Ledger Architecture
Deep dive into InferaDB's storage layer — a per-vault blockchain with Raft consensus.
Overview
The Ledger is InferaDB’s storage layer. It provides durable, replicated, cryptographically verifiable storage for all authorization data. Every write commits to a per-vault blockchain via Raft, producing Merkle proofs for independent integrity verification.
Consensus
The Ledger uses OpenRaft. Clusters require an odd number of nodes (typically 3 or 5). The leader handles all writes; reads can be served by any node depending on consistency requirements.
Storage Engine
Custom B+ tree storage engine built for authorization workloads:
| Property | Detail |
|---|---|
| Tables | 21 internal tables |
| Write model | Single-writer (serialized through Raft) |
| Page checksums | XXHash per page for corruption detection |
| Compression | zstd for snapshots |
Key Format
All keys in the storage engine follow a composite format:
vault_id (8 bytes) + bucket_id (1 byte) + local_key (variable)
This ensures vault-level data locality and efficient per-vault range scans.

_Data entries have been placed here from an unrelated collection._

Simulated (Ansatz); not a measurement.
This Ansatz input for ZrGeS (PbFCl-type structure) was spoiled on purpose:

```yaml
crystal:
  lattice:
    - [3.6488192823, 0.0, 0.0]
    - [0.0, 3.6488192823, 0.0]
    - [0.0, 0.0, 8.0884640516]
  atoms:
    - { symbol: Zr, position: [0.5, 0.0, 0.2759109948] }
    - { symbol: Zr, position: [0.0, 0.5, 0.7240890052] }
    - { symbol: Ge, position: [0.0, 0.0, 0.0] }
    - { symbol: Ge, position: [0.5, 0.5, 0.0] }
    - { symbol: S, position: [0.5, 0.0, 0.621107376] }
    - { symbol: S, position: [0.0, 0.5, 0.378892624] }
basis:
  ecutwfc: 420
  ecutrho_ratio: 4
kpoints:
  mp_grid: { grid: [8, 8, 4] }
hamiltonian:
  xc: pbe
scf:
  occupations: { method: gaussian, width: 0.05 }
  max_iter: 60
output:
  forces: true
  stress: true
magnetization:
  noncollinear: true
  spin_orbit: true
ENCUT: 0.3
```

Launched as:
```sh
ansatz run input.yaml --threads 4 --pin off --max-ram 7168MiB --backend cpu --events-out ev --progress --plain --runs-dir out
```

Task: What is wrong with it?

State Root and Merkle Proofs
State Root Computation
256-bucket state root, updated incrementally. Only buckets affected by a write are recomputed, keeping overhead constant regardless of data size.
Merkle Proofs
| Proof Type | Verifiable? | Description |
|---|---|---|
| Point read | Yes | Prove that a specific key has a specific value |
| Transaction inclusion | Yes | Prove that a transaction was included in a specific block |
| List operation | No | List results are not individually provable |
Clients can verify point reads and transaction inclusion without trusting any Ledger node.
Write Path
Client
→ Leader node
→ Raft AppendEntries to followers
→ Quorum acknowledgment
→ Commit to local B+ tree
→ Produce block with state_root
→ Return revision token to client
Each committed write produces a block with the updated state_root, linked to the vault’s chain.
Write Latency
| Percentile | Latency |
|---|---|
| p50 | ~3–4 ms |
| p99 | ~10–15 ms |
Adaptive Batching
Writes are batched under load:
| Parameter | Default | Description |
|---|---|---|
| Max batch size | 100 | Maximum writes per batch |
| Batch timeout | 5 ms | Maximum wait time before flushing a batch |
| Eager commit | On | Commit immediately when a single write arrives |
With eager commit (default), single writes commit immediately. Under high throughput, writes batch automatically.
Idempotency
Two-tier idempotency for safe retries:
- In-memory cache — Moka LRU for fast deduplication of immediate retries
- Replicated entries — Idempotency keys persisted through Raft, surviving leader failover
Snapshots
| Property | Detail |
|---|---|
| Format | Binary, zstd-compressed |
| Trigger interval | Every 5 minutes or 10,000 blocks |
| Purpose | Faster node recovery and log compaction |
New nodes receive a snapshot instead of replaying the entire Raft log.
Vault Health Monitoring
Continuous per-vault chain health monitoring:
- Detects gaps in the block sequence
- Validates page checksums on read
- Triggers auto-recovery from peer replicas when corruption is detected
Multi-Region Deployment
Independent Raft groups per region. Data residency is enforced at the vault level:
# Pin a Ledger node to a specific region
inferadb-ledger --region us-east-1
Vaults are pinned to a region at creation. Data is stored only on nodes within that region for GDPR and data residency compliance.